C&J Energy Services (CJES) is a domestic provider of hydraulic fracturing, coiled tubing, and pressuring pumping services used in technically-demanding natural gas and oil drilling.
Fracturing is a well stimulation process that forces fluids and other materials into producing formations under high pressure in order to penetrate cracks from which gas and other hydrocarbons can be extracted.
The company serves basins in central southern states, including Eagle Ford Shale, Granite Wash, and Haynesville Shale. Customers include oil and gas producers such as Apache (APA), Penn Virginia (PVA), and Anadarko (APC).
CJES’s fracturing operations consist of six hydraulic fracturing fleets comprised of 103 pressure pumps with total horsepower capacity of 206,000. It also includes related equipment, such as blending units, manifolds, and data vans. These fleets are specifically designed for unconventional formations requiring long lateral segments and multiple fracturing stages.
The company also provides coiled tubing services, which involves the insertion of steel tubing in wells that transport materials and equipment. CJES also offers related pressure pumping services, such as well injection, cased-hole testing and mud displacement.
Additionally, through its Total E&S subsidiary (acquired last April), the company makes and repairs equipment used in its businesses and for third parties.
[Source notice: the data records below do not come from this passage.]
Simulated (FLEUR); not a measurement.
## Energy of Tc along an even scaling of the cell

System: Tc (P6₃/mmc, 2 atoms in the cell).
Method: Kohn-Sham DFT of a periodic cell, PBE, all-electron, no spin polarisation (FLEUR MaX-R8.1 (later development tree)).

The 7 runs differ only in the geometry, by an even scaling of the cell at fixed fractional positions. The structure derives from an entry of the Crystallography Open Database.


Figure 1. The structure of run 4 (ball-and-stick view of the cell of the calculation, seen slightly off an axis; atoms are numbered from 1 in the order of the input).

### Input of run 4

CJES reported fourth-quarter 2011 results on February 15, a week after we recommended the stock. Despite the decision by some of its customers to purchase their own sand for certain jobs (which contributed to a sequential decline in average monthly revenue per horsepower), total revenue still surged 156% year-over-year to $220.1 million.
As with the prior quarter, CJES benefited from the deployment of three additional fleets versus 2010. Hydraulic fracturing services revenue jumped 162% to $172.6 million, as it completed 1,151 fracturing stages compared to just 389 in the prior year. Coiled tubing services revenue climbed 105% to $32 million, with the number of jobs completed rising 60% to 849.
Its Total E&S subsidiary added $11.2 million to revenue, up 75% sequentially. The operating margin improved 350 basis points to 35.87%. Net income more than tripled to $53.43 million or $1 per share—9 cents above the consensus estimate.
The strong Q4 showing has helped CJES shares rise about 12% since our initial recommendation. Yet the stock remains well off its post initial public offering peak of $32.80, set last August. It has also come off its recent high of more than $23.
This most recent weakness suggests investors remain concerned over the persistently low natural gas price environment, which has resulted in a dramatic decline in natural gas drilling activity—especially in dry gas basins. Indeed, oil and gas producers continue to cut gas production in order to reduce excess supply.
Magnifying this concern is the surplus of natural gas inventory stemming from the rise in shale drilling over the past several years and unseasonably warm weather during recent months. This is likely to result in elevated natural gas inventory level over the near term, which could keep gas prices low and continue to weigh negatively on drilling activity. We view these concerns as both real and ongoing.
However, industry production cuts and greater demand from utility providers should eventually help stabilize prices. Investors may also be overestimating the negative impact these trends could have on CJES. All of its fracturing equipment is currently deployed in oil and liquids rich basins.
Because liquid gas contains other hydrocarbons that can be stripped out and sold, wet gas drilling activity has fared much better than dry gas due to oil and gas producers shifting their production towards these more profitable basins. CJES also has six term fracturing contracts with major customers—most of which last through the current year. This offers some business stability should industry conditions worsen.
We believe the attractiveness of its modern fleets, which have all been put into service over the past four years, has also contributed to CJES’s recent growth and could help garner contract wins when two additional fleets get deployed in Q2 and Q3.
From a valuation standpoint, CJES’s stock remains exceedingly attractive—trading at a ridiculously low 4.8 times its 2012 earnings estimate. This implies investors continue to maintain low expectations regarding near-term prospects. If CJES’s operating results continue to exceed these cautious views, the stock should rise substantially from current levels.